Parser written using Chervotain’s DSL looks very similar to BNF, in our case, it basically means the following:

Input is an expression.
Expression is an addition expression (we could use addition expression as a top-level, but I like it to be flexible).
Addition expression consists of 1 or more multiplication expressions.
Multiplication expression consists of 1 or more atomic expressions. Also, multiplication expression is described as a descendant of addition expression for a reason: deeper rules have higher priority, so multiplication expressions will always be evaluated before addition.
Atomic expression is either parenthesis expression of number literal.
Parenthesis expression consists of left parenthesis, expression (recursion here!), and right parenthesis. Recursion is very important here, it means that we can put any expression inside parens and it will be parsed in exactly the same way.

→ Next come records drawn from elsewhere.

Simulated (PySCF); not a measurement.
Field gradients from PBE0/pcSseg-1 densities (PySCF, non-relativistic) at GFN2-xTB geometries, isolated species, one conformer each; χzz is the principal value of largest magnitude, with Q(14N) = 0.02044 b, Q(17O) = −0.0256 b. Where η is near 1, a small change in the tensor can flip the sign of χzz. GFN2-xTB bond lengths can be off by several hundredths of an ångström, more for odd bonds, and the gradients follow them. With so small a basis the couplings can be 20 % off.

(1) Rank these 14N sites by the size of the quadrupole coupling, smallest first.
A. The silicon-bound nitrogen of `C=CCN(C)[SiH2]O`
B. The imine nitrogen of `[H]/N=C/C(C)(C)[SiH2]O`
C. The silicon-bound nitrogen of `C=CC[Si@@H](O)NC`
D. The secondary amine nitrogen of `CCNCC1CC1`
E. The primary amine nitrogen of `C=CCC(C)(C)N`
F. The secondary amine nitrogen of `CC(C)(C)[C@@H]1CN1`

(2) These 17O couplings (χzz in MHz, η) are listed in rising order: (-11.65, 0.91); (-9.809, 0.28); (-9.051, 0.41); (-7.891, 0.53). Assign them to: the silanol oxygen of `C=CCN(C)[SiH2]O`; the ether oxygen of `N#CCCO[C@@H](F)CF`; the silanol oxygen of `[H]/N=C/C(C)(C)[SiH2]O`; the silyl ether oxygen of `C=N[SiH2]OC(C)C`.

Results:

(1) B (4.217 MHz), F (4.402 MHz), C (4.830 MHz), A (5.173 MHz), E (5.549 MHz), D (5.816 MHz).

That’s it. Now you can use this parser to create CSTs, like this:

    this.parser = new FormulaParser();
    this.parser.reset();
    this.parser.input = lexingResult.tokens;
    const cst = this.parser.expression();

Also, there’s another useful tool if you want to explore syntax trees: https://ohmlang.github.io/editor/

Visitor

A visitor is a place where the actual execution is happening. It is called visitor because it implements a Visitor pattern. I’d recommend familiarizing yourself with it in case you aren’t because it will make things a lot more clear. In a nutshell, a visitor reduces the syntax tree to a single value by recursively visiting (calculating) each node of the tree. Chevrotain’s parser provides us with the base class with the implementation of visitor pattern, we get it by calling parser.getBaseCstVisitorConstructorWithDefaults(). Then, all we need to do is to inherit from it and add methods for visiting each node type. As you can see, addition and multiplication are almost the same, so it could be generalized, but I wanted to keep this code as simple and straightforward as possible.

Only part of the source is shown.